Pentagon, Navy Debate Carrier Deployment Cycles

On Monday, U.S. Chief of Naval Operations Adm. Mike Gilday pushed back on the idea that the Navy's 36-month carrier training / deployment schedule "hasn't worked for years," as Secretary of Defense Mark Esper told the House Armed Services Committee last week.
In testimony Wednesday, Esper told the committee that the Pentagon's delay in producing the Navy's long-term shipbuilding plan stems in part from questions about the Optimized Fleet Response Plan (OFRP). “An assumption in the [Navy's force structure assessment] is that the OFRP works. The OFRP hasn’t worked for years, so why should we assume it will work in the future?" Esper said.
The OFRP is a three-year maintenance, training and sustainment schedule built around a seven-month-per-cycle deployment at sea. Over the course of the past five years, OFRP has been used to manage five carrier strike groups, and the Navy has not hit the plan's timetable targets for maintenance and readiness. Two parallel reviews - one at the Navy level and one at the Pentagon level - are currently under way.
On Monday, Adm. Gilday pointed out that despite departures from the OFRP schedule, the fleet has made "every deployment that we've been directed to do." Speaking at the WEST conference in San Diego, Gilday said that he doesn't "necessarily agree with the secretary's assessment" of OFRP, "with all due respect," Navy Times reported. However, Gilday has still directed an assessment of the OFRP schedule.

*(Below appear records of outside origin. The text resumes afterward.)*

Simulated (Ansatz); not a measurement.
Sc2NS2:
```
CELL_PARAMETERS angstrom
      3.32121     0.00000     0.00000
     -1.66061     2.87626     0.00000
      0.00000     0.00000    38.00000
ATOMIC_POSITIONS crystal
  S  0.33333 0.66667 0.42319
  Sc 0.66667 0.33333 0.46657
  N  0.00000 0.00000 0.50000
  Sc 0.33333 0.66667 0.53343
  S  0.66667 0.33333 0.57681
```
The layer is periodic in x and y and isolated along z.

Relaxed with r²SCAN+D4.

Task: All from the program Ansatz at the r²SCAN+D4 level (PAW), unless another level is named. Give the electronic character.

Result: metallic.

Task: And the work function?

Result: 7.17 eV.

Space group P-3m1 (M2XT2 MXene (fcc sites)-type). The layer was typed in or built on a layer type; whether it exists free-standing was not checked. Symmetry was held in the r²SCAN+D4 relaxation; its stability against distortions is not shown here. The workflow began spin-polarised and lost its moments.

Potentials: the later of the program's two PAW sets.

Gilday also used the opportunity to explain why the Navy's FY2021 budget calls for decommissioning the first four littoral combat ships (the first two hulls in each of the two variants). These vessels were sidelined in 2016 as part of a restructuring of the LCS program, and they were set aside as test platforms. They have been undergoing evaluation ever since in order to get to the root of the "issues with hull maintenance and engineering that kept plaguing us and kept us from getting those ships to sea,” Gilday said. They are not combat ready and have not received upgrades like the rest of the LCS hulls, and Gilday said that the lightly-armed ships would require $2 billion to make ready - funds that they Navy could use elsewhere.